The climate related science readily available to the general public has been backed and peer-reviewed by the world’s top climate scientists. This research is a major part of what constitutes the Intergovernmental Panel on Climate Change (IPCC) reports, which are updated every six years. In 1999, climate scientist Stephen Schneider wrote Science as a Contact Sport: Inside the Battle to Save the Earth’s Climate. As an integral member of the IPCC, he explains that “the IPCC’s purpose is to provide a comprehensive and objective assessment of scientific, technical and socio-economic information that could lead to a better understanding of human-induced climate change, its potential impacts, and the options for adaptation and mitigation.” The IPCC reports are the product of thousands of scientists from around the world who serve as volunteer authors, contributors or reviewers.

The IPCC’s reports set forth conclusions about the causes and effects of climate change as well as the costs and benefits of solving the problem. These reports are intended to assist policymakers worldwide make informed decisions and develop effective strategies to reduce greenhouse gas emissions and control climate change related issues. The IPCC redoes its assessments every six years (the most recent was released September 2013) since new data and improved theory allows scientists to update their prior assumptions and increase their confidence in the conclusions.

As a historical climate scientist, Schneider provides clear, peer-reviewed evidence for things that ‘should keep us awake at night’. It has been said that it is far better to plan for things such as climate change related sea level rise as a ‘no regret strategy’ than to plan for nothing at all. At the top of Schneider’s consequences of worse case scenarios, human life would be vulnerable in many ways.
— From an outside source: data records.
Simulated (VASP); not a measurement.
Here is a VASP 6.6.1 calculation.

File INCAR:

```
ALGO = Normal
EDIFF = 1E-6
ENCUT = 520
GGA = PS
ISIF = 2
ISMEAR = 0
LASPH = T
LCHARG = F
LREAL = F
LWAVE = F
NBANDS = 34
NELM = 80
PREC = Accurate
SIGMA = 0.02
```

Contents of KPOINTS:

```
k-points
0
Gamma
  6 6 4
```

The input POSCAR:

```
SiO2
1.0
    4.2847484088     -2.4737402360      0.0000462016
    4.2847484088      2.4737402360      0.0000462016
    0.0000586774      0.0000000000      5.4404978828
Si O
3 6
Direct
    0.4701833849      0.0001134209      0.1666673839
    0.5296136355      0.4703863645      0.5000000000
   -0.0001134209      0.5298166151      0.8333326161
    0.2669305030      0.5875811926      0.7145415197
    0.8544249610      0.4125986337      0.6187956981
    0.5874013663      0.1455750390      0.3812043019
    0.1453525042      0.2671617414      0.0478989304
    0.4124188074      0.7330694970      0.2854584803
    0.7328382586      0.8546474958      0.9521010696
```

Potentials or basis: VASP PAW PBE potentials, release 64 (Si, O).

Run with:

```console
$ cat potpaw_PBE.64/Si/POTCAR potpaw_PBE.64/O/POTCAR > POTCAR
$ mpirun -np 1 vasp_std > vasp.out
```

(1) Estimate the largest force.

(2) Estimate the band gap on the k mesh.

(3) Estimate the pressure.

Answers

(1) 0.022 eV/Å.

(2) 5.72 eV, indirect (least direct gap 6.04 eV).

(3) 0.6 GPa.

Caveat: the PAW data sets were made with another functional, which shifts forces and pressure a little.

Cities on river deltas or close to coastlines, particularly in Asia, would suffer because of rising sea levels and intensifying tropical cyclones, potentially creating hundreds of millions of environmental refugees and consequent political instability. The extent to which environmental refugees would create a military security problem is controversial, but a group of retired high-ranking US senior military officers, when asked to examine the role of climate change as a security threat, called it a “threat multiplier.” They meant that climate doesn’t by itself create stressed human conditions but that climate change can be the final straw that breaks the already stressed systems and thus multiplies the threats. (p. 198)

“Ninety-seven percent of climate scientists agree that climate-warming trends over the past century are very likely due to human activities and most of the leading scientific organizations worldwide have issued public statements endorsing this position.” (http://climate.nasa.gov/scientific-consensus) Despite this, climate scientists have struggled with climate skeptics, contrarians, deniers and a disengaged public for over three decades.

Climate change deniers seem to be ubiquitous and well represented in the popular media. Examples of techniques used to distract the public or discredit mainstream climate scientists include support of special interests that heavily block the transition to renewable energy by spreading doubt, supporting powerful anti-climate science lobbyists and public information campaigns that portray climate change mitigation options as unfair economic burdens.